Margarita Khartanovich, Head of Insight, Binary District discusses how new blockchain technology will impact payments
When assessing the importance of an emerging technology for businesses the first thing to do is to dispense with all the hype. Then, look beyond the headlines to whether, fundamentally, the technology will make a positive impact. This can be measured by determining if it makes things faster, easier, cheaper or more secure. In the case of blockchain and its potential for the payments industry, the answer is ‘yes’ to all the above.
Blockchain – or distributed ledger technology – can be a tricky concept for the uninitiated to get their head around. Luckily, there are plenty of great introductory guides online. However, for our purposes, in relation to payments, the most crucial detail is that the blockchain can provide a real-time, single and transparent record of a transaction which is nearly impossible to corrupt. Payments do not require manual processing or third-party verification.
In essence, the blockchain provides an entirely new basis for the payments industry to operate on. This is facilitating the creation of a range of exciting and innovative solutions for clearing and settling payments of any type. For example, IBM, KlickEx Group, and the Stellar Foundation have designed a universal, cross-border blockchain payments solution that reduces the time it takes for a payment to clear from days to seconds by completing the process all on one network.
R3 is working with 22 of the world’s largest banks to develop an international payments system on the blockchain to enable the transaction of every currency and all future cryptocurrencies. Meanwhile, Mastercard has adopted a hybrid approach by enabling blockchain payments in traditional local money using its existing settlement systems.

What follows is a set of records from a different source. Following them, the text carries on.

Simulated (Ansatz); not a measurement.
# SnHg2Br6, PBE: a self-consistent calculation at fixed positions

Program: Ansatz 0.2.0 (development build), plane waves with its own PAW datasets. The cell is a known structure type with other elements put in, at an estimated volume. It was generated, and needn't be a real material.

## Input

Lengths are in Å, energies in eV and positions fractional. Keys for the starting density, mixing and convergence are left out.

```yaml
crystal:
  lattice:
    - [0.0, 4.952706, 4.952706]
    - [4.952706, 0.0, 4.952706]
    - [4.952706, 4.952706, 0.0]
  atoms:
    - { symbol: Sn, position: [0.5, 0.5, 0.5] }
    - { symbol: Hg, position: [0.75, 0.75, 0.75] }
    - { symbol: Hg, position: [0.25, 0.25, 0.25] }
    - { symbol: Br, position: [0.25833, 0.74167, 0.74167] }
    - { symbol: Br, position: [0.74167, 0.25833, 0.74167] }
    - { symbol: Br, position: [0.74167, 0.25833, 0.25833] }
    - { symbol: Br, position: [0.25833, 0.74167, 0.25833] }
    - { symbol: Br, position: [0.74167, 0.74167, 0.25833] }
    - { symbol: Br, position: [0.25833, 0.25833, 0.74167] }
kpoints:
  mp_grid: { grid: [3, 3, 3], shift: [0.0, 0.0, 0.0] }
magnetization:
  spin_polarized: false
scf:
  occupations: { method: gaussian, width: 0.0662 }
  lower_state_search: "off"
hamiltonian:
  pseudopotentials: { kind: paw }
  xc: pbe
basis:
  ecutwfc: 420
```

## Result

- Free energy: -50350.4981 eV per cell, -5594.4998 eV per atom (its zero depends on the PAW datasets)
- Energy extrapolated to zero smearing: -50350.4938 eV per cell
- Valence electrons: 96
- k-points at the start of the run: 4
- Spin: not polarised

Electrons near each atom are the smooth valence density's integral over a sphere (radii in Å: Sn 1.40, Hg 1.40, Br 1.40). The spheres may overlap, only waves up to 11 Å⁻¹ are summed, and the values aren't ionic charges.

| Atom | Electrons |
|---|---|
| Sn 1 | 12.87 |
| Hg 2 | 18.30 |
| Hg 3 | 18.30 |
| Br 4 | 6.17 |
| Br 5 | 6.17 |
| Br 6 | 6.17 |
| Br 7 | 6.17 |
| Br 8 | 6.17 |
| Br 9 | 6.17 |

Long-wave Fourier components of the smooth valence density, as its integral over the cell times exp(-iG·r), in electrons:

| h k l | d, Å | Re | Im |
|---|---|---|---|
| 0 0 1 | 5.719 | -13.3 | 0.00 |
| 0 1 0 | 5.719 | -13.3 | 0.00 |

Companies such as Waves are developing an open blockchain platform designed for mass adoption. Anyone can use Waves to launch, distribute and trade their own crypto token.
The list of different applications goes on and on but the bottom line is that banks, credit card companies, fintech startups and establish tech industries are all developing blockchain-based payments solutions.
The big question is when will this technology gain widespread adoption by consumers and businesses? The answer depends who you ask. Swift, which handles the majority of high-value international payments, recently announced the results of a test of blockchain technology on the accounts of 34 banks. It concluded that ‘further progress is needed’ before blockchain was ready for mainstream payments adoption. Although the test underlined the speed and cost-savings inherent in blockchain-based payments, it also revealed that many banks need to completely overhaul their infrastructure before they are ready for the blockchain revolution. In contrast, Ripple argues that it’s approach means that it is already able to process as many transactions as Visa.
There is also more fundamental issues to resolve such as basic customer service. If you lose your password to a blockchain wallet there is no mechanism of recovery. Similarly, refunds, verifying loss and identifying transactions committed with stolen credit card information will be headaches for businesses seeking to enable blockchain payments.
Of course, with any revolutionary new technology there will be plenty of hurdles that threaten to hold back adoption. The key factor is whether there is the resolve and resources to overcome these issues. Given the interest of all the major players in the financial industry and the adoption of blockchain in other verticals such as supply chain management, insurance and even the media – there is clearly the money and technical know-how available to find solutions to these problems. Indeed, UBS Wealth Management recently said in a research note that blockchain could add as much as $400 billion of annual global economic value by 2027.
So, what is the conclusion for the average business owner, consumer or financial services professional? Well, blockchain has an incredible amount of promise and can apply to a huge range of different financial services – especially payments. There are numerous companies coming up with a range of solutions but there’s no real consensus on the best approach. Scalability has been identified as a major headwind and legacy technology at financial institutions poses a problem. Such is the rapid pace of development that the situation is changing on a near-monthly basis. Therefore, if you work in finance and you’re not familiar with blockchain, now is the time to become an expert in the technology. If you’re a business owner, chances are using a blockchain-based payments solution will only be beneficial in a few circumstances.